And yes indeed, BF has been chosen to undergo a similar process. He has been prepped for the operation by Mom, who, under the guise of committing him to a stop-smoking regimen, has been drugging/hypnotizing him so that his subconscious mind will revert into a helpless black pit, where it will remain forever while his brain is replaced with that of a prospective white. And yes, the movie explains this concept every bit as poorly as I just did. Just prior to the Big Day, we are also treated to another incredibly shocking plot twist: seemingly tolerant and broad-minded GF is right up to her empty head in this wicked cabal! Her bringing BF out to the ol’ homestead to meet the folks was a big ruse all along. And she would have gotten away with it too, if it weren’t for you pesky kids! Ooops….I’m attributing a sophistication to this movie that it in no way warrants. Let’s move on.
This brings me to another salient point: Get Out has many white characters in leading, supporting, and bit roles, but not a single one of them turns out to have any redeeming traits whatsoever. None. Remember the empathetic blind art dealer from before? Well, guess who won the donor lottery to have his brain transplanted into BF, that he might see the world through his ebony eyes? Not only does GF turn out to be a Judas, but she also has pulled this stunt with lots of other guys before – she even has the chutzpah to tell BF, ‘But you were my favorite among all of them’! After BF tells Dad about the deer that they hit, the old dear (hee, hee) launches into a spiel that not so subtly foreshadows his true feelings toward blacks:
You know what I say? I say one down, a couple hundred thousand to go. I don’t mean to get on my high horse, but I’m telling you, I do not like the deer. I’m sick of it; they’re taking over. They’re like rats. They’re destroying the ecosystem. I see a dead deer on the side of the road and I think, “That’s a start.”

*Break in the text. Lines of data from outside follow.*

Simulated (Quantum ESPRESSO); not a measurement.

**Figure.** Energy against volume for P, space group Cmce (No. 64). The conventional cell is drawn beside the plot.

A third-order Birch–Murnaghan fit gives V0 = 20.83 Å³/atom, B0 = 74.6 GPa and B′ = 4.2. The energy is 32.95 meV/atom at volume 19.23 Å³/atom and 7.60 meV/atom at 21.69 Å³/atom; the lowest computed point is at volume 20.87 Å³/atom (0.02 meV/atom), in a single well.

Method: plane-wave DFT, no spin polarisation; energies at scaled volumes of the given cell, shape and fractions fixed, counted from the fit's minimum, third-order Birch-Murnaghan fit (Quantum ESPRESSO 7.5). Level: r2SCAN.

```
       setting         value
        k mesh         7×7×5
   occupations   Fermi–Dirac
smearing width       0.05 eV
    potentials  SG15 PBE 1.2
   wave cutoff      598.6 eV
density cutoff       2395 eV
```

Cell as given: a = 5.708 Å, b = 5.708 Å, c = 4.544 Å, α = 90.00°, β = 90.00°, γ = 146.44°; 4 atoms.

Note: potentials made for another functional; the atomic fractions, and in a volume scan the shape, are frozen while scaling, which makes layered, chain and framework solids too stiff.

But of course, this in no wise deters his own innate lust to take possession of a fine specimen of Mandingohood himself. Is this meant to be a subtle rejoinder against legitimate white grievances regarding black rape? I think it very well could be.
Well, if we’ve learned anything from Tarantino, we know there’s only one way for BF to remedy this situation: kill the lot of them in sadistic, horrifying fashion. And he proceeds to do just that. The blood flies profusely during this last part of the movie, and it bears little artistic difference to a snuff film. Dad’s death is especially poetic, as he is impaled with a pair of deer antlers incongruously hanging on the wall of his den. Did Kipling ever use this image in any of his works? GF, with ample help from the two Uncle Tom servants, puts a pretty good licking on BF, though, and his fate seems to be a grim one….but fortuitously, his Best Pal shows up with the cops just in time to save the day.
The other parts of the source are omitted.